It has become a mere spectator as cabinet ministers openly support the move of B.S. Yeddyurappa, the party’s first chief minister in the state, to launch his own party in December.

This might well be the first time in the country’s political history that a state is witnessing the spectacle of a group of politicians functioning simultaneously as cabinet ministers and builders of a rival political party.

Yeddyurappa, who was forced to quit as chief minister in July last year over mining bribery charges, has also not resigned from the party yet.

He says he will remain a BJP member till Dec 9 – while going round the state to mobilise support for the new party to be launched Dec 10 at a public meeting in Haveri, about 350 km north of Bangalore.

The BJP might be smug that not acting against Yeddyurappa, like suspending or expelling him from the party, is a political strategy as it would not like to see him portray himself as a “victim”.
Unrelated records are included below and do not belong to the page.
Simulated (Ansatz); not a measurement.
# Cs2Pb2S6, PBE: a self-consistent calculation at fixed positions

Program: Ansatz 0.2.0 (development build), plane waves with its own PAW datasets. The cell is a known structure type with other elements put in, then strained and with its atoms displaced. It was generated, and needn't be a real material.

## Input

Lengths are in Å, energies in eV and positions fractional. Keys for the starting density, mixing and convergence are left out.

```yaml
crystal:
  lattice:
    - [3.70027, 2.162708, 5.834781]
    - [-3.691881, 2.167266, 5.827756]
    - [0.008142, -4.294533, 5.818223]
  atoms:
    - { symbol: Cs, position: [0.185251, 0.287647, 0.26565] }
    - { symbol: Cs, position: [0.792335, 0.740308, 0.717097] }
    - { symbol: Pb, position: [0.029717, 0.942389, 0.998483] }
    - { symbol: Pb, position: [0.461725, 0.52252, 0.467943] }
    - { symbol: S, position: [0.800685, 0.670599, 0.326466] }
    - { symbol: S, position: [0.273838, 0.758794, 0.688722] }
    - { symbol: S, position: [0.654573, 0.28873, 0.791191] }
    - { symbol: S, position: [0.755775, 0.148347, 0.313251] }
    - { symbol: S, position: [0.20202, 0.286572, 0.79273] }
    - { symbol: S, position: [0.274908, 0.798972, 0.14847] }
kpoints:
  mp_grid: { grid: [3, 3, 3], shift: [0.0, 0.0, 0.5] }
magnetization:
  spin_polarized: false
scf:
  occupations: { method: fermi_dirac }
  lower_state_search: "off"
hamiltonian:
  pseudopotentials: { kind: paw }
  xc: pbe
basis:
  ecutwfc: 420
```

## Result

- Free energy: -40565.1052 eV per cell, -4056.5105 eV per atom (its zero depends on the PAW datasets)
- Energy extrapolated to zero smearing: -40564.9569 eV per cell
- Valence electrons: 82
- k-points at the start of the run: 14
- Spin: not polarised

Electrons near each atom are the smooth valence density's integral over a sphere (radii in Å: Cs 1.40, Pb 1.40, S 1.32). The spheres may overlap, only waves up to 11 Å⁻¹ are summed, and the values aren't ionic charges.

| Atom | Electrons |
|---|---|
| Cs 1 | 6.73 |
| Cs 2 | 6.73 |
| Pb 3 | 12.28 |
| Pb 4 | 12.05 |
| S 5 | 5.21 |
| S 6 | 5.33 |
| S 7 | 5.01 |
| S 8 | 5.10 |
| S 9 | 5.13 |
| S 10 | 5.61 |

But its record in the state in the last four years shows that this is not any strategy but fear of losing the government if discipline is enforced.

In fact, the party rule in the state has been dominated not only by corruption and other scandals but also sort of a free for all in the party.

It began with the mining barons, the Reddy brothers, in the first year of the party rule. They rebelled against Yeddyurappa twice in two years but no action was taken against them.

Even now, one of the brothers, G. Somashekara Reddy, a party legislator from Bellary, and J. Shantha, a BJP Lok Sabha member from Bellary, are openly backing a party founded last year by former BJP minister B. Sriramulu, after leaving the BJP. Shantha is Sriramulu’s sister.

The BJP has not even suspended them from the party.

Nearly half the ministers in the Shettar cabinet of 34 members are believed to be Yeddyurappa loyalists.

The ministers openly or tacitly supporting Yeddyurappa’s move to form a new party include C.M. Udasi (public works), Shobha Karandlaje (energy), M.P. Renukacharya (excise), Murugesh Nirani (industries), Basavaraj Bommai (water resources) and V. Somanna (housing).

Others, like Animal Husbandry Minister Revu Naik Belamagi, say they will decide on joining the new party once they get a formal invite.

Yeddyurappa’s son B.Y. Raghavendra, a BJP Lok Sabha member from Karnataka, is also actively working for the formation of his father’s party. Earlier this week, he performed the ‘ground-breaking’ ceremony for the new party’s office at Shikaripura, Yeddyurappa’s assembly constituency, in Shimoga, about 280 km north of Bangalore.

Ministers and MPs like Raghavendra have clearly realised that their party’s central leadership will not dare act against them as that could lead to the collapse of the Shettar ministry, though it has only just seven months more in office. The assembly polls are due in May next.

The only senior BJP leader to face action for “anti-party” activities so far is former central minister V. Dhananjaya Kumar.

He was expelled from the party early this month for six years, more for attacking Shettar than for backing Yeddyurappa.

With BJP president Nitin Gadkari himself fighting for survival following the Maharashtra irrigation scam and dubious investments in his firms, it is party time for the party’s legislators and ministers in Karnataka – having the cake and eating it too, as long as possible.